On April 12, 2026, on the eve of Holocaust Remembrance Day, the Holocaust Survivors’ Rights Authority published new data on people whose personal biographies remain a living testimony to one of the most terrible tragedies in the history of the Jewish people. According to this data, about 111,000 Holocaust survivors live in Israel today. All of them are over 80 years old, and almost a third have already crossed the 90-year mark.
This is not just statistics for a report and not an ordinary demographic summary. For Israel, such figures carry special weight because they concern a generation that went through destruction, exile, humiliation, camps, ghettos, persecution, and then helped build and strengthen the Jewish state. And the closer the country approaches another memorial date, the more acutely not only the historical responsibility is felt, but also the question of time: the number of direct memory bearers is decreasing.
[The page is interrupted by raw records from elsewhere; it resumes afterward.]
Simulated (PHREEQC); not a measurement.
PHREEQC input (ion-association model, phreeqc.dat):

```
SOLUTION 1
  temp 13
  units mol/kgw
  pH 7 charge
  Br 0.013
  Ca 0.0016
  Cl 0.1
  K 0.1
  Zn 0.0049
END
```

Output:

At the same time, the picture of Jewish history has radically changed over the past decades. If in 1939, on the eve of World War II, there were about 16.6 million Jews in the world, then at the beginning of 2025, as reported with reference to the news service “Kan,” there were about 15.8 million. In other words, even decades after the Holocaust, the Jewish people have still not restored their pre-war numbers.
Israel has become the main center of the Jewish world
Against this background, another indicator is especially significant. If in 1939 only about 449,000 Jews lived in the territory of present-day Israel, which is about 3% of the world’s Jewry, today about 7.2 million Jews live in the State of Israel — about 45% of all Jews in the world.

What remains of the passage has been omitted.